Scientists propose novel method to synthesize atomic dispersed Cu-N-C catalyst

Non-noble metal nitrogen doped carbon material (M-N-C) catalysts are considered as potential alternatives for precious metals, due to their abundance, biocompatibility, environmental benign and high catalytic performance.

However, the current synthetic strategies for fabricating M-N-C catalysts via high-temperature pyrolysis unavoidably lead to a structural heterogeneity.

In order to obtain M-N-C with atomically dispersed active sites, a post-treatment is required to remove the inorganic metal-containing nanoparticles. This makes the whole synthesis complicated and environmentally unfriendly, and even damages the structure of M-Nx site.

Recently, a research team led by Prof. YANG Yong from the Qingdao Institute of Bioenergy and Bioprocess Technology (QIBEBT) of the Chinese Academy of Sciences has developed a simple, economical and efficient high-temperature pyrolysis synthetic method. The study was published in ACS Applied Materials & Interfaces.

Using environmentally friendly biochar and inexpensive Cu (NO₃)₂ as the raw materials without post-treatment process, scientists have synthesized the atomic dispersed Cu-N-C catalyst. The atomic dispersion of coordinatively unsaturated Cu-N₂ sites is on biomass-derived hierarchically N-doped porous carbon with high specific surface area.

"This catalyst exhibits outstanding catalytic performance for Glaser-Hay coupling of terminal alkynes under base-free, ligand-free conditions by using air as oxidant," said REN Peng, a postgraduate student from QIBEBT and first author of the study.

This protocol has addressed the poor selectivity issue in the synthesis of asymmetric 1,3-diyens, it's an important advancement to the field, commented by the peer reviewers.

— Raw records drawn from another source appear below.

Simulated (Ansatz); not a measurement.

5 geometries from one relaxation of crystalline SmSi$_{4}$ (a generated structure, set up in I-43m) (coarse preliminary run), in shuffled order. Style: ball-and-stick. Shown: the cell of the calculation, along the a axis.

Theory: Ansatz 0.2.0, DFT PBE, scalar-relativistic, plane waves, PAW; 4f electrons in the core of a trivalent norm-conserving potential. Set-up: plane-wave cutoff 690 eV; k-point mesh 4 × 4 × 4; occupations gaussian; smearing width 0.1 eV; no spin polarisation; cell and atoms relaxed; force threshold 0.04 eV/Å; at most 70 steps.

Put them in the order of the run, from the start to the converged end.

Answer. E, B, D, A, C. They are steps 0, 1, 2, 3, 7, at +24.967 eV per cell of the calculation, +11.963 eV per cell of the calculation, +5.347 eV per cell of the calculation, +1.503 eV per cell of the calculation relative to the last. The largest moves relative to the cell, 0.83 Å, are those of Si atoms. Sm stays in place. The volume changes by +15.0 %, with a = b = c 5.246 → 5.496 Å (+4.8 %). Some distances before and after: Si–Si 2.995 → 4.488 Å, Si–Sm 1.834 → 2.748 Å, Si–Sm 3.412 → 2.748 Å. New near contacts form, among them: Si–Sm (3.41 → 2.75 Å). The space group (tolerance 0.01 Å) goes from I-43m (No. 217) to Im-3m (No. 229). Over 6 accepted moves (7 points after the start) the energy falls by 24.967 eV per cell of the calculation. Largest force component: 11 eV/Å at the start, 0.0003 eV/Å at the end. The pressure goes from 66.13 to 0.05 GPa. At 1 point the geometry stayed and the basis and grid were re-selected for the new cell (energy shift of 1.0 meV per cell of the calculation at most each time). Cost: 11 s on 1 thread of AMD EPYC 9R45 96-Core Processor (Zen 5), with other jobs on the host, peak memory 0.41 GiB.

Experimental results and theoretical calculations revealed that the low N coordination number of single-atom Cu sites in Cu-N₂ exhibited a preferential adsorption to terminal alkyne; meanwhile, the adjacent pyridinic N sites on the carbon matrix facilitated the deprotonation of the adsorbed alkyne to generate the key intermediate species, thus synergistically boosting the reaction.

This work not only provides an alternative facile synthetic strategy for fabricating atomically dispersed M-N-C catalysts, but also represents a significant advance for accessing (un)symmetrical 1,3-diynes from Glaser-Hay coupling.